A couple weeks ago when it was actually feeling like winter in NYC I had to ditch my computer to look out the window – was I actually hearing a flock of geese (or ducks 😅) just now migrating south?! Didn’t that used to happen in the fall? Some quick googling didn’t really help, I couldn’t see who had just zoomed by and I don’t know much about birds.
Turns out things are happening with birds, but not exactly in the way I had considered. Flowingdata shared The Washington Post’s Climate Lab: Bird populations are declining. Some are in your neighborhood. piece created with data from eBird.
I’m on a Zoom call with a team of researchers from the Cornell Lab of Ornithology, their gridded video feeds a sort of Hollywood Squares of bird nerds, and we’re discussing the decline and fall of North America’s bird population — a staggering loss of 3 billion breeding adults, or nearly 30 percent of the population, in just a half century — when all of a sudden Gus Axelson picks up his binoculars and peers out the window.
“Gus,” I ask, “are you birding right now?”

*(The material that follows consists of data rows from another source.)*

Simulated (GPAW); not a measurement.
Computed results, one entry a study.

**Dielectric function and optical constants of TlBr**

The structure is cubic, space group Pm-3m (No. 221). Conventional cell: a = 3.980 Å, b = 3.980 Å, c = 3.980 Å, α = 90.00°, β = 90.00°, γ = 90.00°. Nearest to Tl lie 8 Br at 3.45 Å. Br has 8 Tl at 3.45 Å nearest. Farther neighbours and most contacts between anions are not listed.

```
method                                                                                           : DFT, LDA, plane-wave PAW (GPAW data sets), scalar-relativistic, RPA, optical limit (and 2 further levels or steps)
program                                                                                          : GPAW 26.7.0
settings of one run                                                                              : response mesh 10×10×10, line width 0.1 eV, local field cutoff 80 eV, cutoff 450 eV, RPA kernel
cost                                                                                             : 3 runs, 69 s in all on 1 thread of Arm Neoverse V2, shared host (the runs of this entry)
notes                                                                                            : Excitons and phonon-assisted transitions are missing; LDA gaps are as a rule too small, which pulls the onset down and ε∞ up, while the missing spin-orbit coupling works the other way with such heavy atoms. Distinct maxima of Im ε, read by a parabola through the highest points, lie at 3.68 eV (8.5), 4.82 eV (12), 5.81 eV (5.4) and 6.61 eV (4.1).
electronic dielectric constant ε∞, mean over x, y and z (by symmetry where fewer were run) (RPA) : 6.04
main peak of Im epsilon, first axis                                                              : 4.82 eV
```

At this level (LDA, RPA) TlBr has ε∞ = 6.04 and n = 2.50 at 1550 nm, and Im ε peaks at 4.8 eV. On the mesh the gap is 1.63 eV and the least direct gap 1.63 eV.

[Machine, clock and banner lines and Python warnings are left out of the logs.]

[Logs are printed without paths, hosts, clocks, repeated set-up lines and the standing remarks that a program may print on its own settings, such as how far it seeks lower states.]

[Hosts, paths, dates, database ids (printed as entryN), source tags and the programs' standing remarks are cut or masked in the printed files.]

Axelson, the Cornell Lab’s editorial director, hastily apologizes, but I tell him to go ahead and bird. I have a job, but birders like Axelson have a calling, and no one can predict when nature will call. “I had white-throated sparrows that have been gone for a couple of days,” Axelson, who leads production of Living Bird, the lab’s quarterly magazine, explains when he puts down the binoculars. “They just popped back up.”